Documentation is extracted from live objects' [docstrings]
using Python's `__doc__` attribute[^execution]. Documentation for
variables is found by examining objects' abstract syntax trees.
[docstrings]: https://docs.python.org/3/glossary.html#term-docstring
[^execution]:
Documented modules are _executed_ in order to provide `__doc__`
attributes. Any [non-fenced] global code in imported modules will
_affect the current runtime environment_.
[non-fenced]: https://stackoverflow.com/questions/19578308/what-is-the-benefit-of-using-main-method-in-python/19578335#19578335
What objects are documented?
----------------------------
[public-private]: #what-objects-are-documented
`pdoc` only extracts _public API_ documentation.[^public]
Code objects (modules, variables, functions, classes, methods) are considered
public in the modules where they are defined (vs. imported from somewhere else)
as long as their _identifiers don't begin with an underscore_ ( \_ ).[^private]
If a module defines [`__all__`][__all__], then only the identifiers contained
in this list are considered public, regardless of where they were defined.
This can be fine-tuned through [`__pdoc__` dict][__pdoc__].
[^public]:
Here, public API refers to the API that is made available
to your project end-users, not the public API e.g. of a
private class that can be reasonably extended elsewhere
by your project developers.
[^private]:
Prefixing private, implementation-specific objects with
an underscore is [a common convention].
[a common convention]: https://docs.python.org/3/tutorial/classes.html#private-variables
[__all__]: https://docs.python.org/3/tutorial/modules.html#importing-from-a-package
Where does `pdoc` get documentation from?

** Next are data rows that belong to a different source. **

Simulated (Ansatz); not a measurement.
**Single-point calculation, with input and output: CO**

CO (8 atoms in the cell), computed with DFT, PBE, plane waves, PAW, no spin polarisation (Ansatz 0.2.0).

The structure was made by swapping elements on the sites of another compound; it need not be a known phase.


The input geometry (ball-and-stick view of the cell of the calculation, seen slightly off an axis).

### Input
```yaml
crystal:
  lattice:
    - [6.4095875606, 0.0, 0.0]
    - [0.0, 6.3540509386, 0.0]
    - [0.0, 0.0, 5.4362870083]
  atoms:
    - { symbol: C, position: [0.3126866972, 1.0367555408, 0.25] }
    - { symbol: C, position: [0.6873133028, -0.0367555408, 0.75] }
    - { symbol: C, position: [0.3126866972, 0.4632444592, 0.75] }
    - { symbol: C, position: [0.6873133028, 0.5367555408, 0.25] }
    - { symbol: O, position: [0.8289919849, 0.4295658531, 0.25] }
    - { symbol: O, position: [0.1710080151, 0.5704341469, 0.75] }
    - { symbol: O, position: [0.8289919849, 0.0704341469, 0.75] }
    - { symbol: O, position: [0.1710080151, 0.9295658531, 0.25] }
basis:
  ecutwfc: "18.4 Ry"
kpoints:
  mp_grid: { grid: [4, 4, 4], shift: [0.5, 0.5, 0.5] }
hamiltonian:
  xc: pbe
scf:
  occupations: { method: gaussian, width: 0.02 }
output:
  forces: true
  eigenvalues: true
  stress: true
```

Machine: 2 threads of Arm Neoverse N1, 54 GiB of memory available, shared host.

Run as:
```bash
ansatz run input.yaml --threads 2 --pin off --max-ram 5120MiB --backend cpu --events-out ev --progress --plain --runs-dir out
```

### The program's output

-----------------------------------------
In Python, objects like modules, functions, classes, and methods
have a special attribute `__doc__` which contains that object's
documentation string ([docstring][docstrings]).
For example, the following code defines a function with a docstring
and shows how to access its contents:
>>> def test():
... """This is a docstring."""
... pass
...
>>> test.__doc__
'This is a docstring.'
It's pretty much the same with classes and modules.
See [PEP-257] for Python docstring conventions.
[PEP-257]: https://www.python.org/dev/peps/pep-0257/
These docstrings are set as descriptions for each module, class,
function, and method listed in the documentation produced by `pdoc`.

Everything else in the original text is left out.